Towards_Keeperhood comments on Bounded AI might be viable

Towards_Keeperhood 19 May 2025 12:56 UTC
1 point
0
The short answer to “How is it different from corrigibility?” is something like: here we’re thinking about systems that are not sufficiently powerful for us to need them to be fully corrigible.
There’s both “attempt to get coherent corrigibility” and “try to deploy corrigibility principles and keep it bounded enough to do a pivotal act”. I think the latter approach is the main one MIRI imagines after having failed to find a simple coherent-description/utility-function for corrigibility. (Where here it would e.g. be ideal if the AI needs to only reason very well in a narrow domain without being able to reason well about general-domain problems like how to take over the world, though at our current level of understanding it seems hard to get the first without the second.)
EDIT: Actually the attempt to get coherent corrigibility also was aimed at bounded AI doing a pivotal act. But people were trying to formulate utility functions so that the AI can have a coherent shape which doesn’t obviously break once large amounts of optimization power are applied (where decently large amounts are needed for doing a pivotal act.)

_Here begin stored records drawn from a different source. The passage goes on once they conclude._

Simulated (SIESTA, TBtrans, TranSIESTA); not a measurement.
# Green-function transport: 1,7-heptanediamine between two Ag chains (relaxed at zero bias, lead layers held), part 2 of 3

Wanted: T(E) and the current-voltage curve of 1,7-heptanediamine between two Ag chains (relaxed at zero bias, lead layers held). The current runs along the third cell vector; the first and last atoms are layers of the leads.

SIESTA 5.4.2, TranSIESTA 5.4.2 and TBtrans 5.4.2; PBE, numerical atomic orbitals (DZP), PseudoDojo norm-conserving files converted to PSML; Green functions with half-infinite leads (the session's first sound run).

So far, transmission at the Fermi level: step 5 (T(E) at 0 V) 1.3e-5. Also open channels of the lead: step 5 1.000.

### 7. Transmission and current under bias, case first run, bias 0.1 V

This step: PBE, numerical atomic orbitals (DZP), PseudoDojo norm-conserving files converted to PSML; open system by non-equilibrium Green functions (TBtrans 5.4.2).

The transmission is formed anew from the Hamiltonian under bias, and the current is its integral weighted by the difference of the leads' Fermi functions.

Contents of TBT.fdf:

And I’d count “training for corrigible behavior/thought patterns in the hopes that the underlying optimization isn’t powerful enough to break those patterns” also into that bucket, though yeah about that MIRI doesn’t talk that much.
- JustinShovelain 20 May 2025 8:24 UTC
  2 points
  0
  Parent
  About getting coherent corrigibility, my and Joar’s post on Updating Utility Functions, makes some progress on a soft form of corrigibility.